Solving Spring Constant: x(t) = 1.5*sin(12.566*t)

[zooboodoo]

1. Homework Statement
A 300 gram mass is attached to a massless spring and allowed to oscillate around an equilibrium according to the equation: x(t) = 1.5*sin(12.566*t). where x is measured in meteres and t in seconds.

a.) What is the spring constant
b.) What is the total mechanical energy of the system
c.) what is the maximum kinetic energy of the mass
d.) what is the maximum velocity of the sytem



2. Homework Equations
F = -kx
Usp= (1/2)kx^2

I think the problem I am having is attempting to relate enough variables in one equation to try to solve for the spring constant, I think I understand that B and C will be the same, when Kinetic energy is at the highest potential energy will be = 0 and that will be same as the total mechanical energy, I just feel like I'm lost trying to solve for the spring constant



3. The Attempt at a Solution
I thought of trying to graph the equation of the graph given however i don't think that this is the apporpriate method to solve the problem, also i thought about substituting an arbitrary time to and try to solve for final velocity working backwards however I'm not sure how to use the equations I've learned to solve for these variables

 

[rock.freak667]

In the equation x(t) = 1.5*sin(12.566*t), do you know what 1.5 represents and what the 12.566 represents?

 

[zooboodoo]

I found another equation online, x=Acos((2(pi)/T) * t) this is position versus time in simple harmonic motion which means that 1.5 is the factor by which it should oscillate between A/-A now from this can i calculate the maximum velocity by using simple substitution?

 

[zooboodoo]

I believe the 1.5 would be the amplitude, and the 12.66 would be 2pi / T = 2pi/frequency?

 

[rock.freak667]

I found another equation online, x=Acos((2(pi)/T) * t) this is position versus time in simple harmonic motion which means that 1.5 is the factor by which it should oscillate between A/-A now from this can i calculate the maximum velocity by using simple substitution?

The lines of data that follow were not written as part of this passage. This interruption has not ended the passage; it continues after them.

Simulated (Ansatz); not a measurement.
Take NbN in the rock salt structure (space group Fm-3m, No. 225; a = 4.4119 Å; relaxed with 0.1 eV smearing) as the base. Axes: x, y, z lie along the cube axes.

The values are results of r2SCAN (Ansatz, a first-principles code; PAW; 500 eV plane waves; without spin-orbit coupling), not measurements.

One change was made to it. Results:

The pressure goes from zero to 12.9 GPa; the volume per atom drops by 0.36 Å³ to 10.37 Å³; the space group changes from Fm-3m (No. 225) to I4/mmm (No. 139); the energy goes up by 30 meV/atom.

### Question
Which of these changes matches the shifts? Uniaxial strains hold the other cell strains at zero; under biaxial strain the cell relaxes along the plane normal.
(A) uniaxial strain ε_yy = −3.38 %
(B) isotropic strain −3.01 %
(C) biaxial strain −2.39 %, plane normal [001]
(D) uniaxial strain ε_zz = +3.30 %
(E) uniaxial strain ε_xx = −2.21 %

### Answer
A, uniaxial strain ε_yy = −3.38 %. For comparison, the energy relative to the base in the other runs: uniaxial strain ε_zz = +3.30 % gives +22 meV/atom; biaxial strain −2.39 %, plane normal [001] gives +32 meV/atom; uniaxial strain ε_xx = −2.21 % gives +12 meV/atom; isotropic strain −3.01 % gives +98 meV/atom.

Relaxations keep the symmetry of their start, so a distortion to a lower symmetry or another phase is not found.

Yes,that is another equation for SHM when you start at max displacement.

But similarly, the equation you have is in the form x=Asin \omega t

A is the amplitude and \omega is the angular frequency.

For a spring how does \omega relate to the spring constant,k?

 

[zooboodoo]

i think i solved for T, 2pi / T = 12.566, T = .500, the equation relating w and k would be, w=(k/m)^.5 ,err, w= root(k/m)

 

[rock.freak667]

I believe the 1.5 would be the amplitude, and the 12.66 would be 2pi / T = 2pi/frequency?

Correct and 12.566 is the angular frequency.

Now for a spring,\omega=?

 

[zooboodoo]

ohhh so if 12.566 is the angular velocity, 12.566=root(k/m) k = 12.566^2 * m (in kilograms?) , k = 47.37?

 

[rock.freak667]

i think i solved for T, 2pi / T = 12.566, T = .500, the equation relating w and k would be, w=(k/m)^.5 ,err, w= root(k/m)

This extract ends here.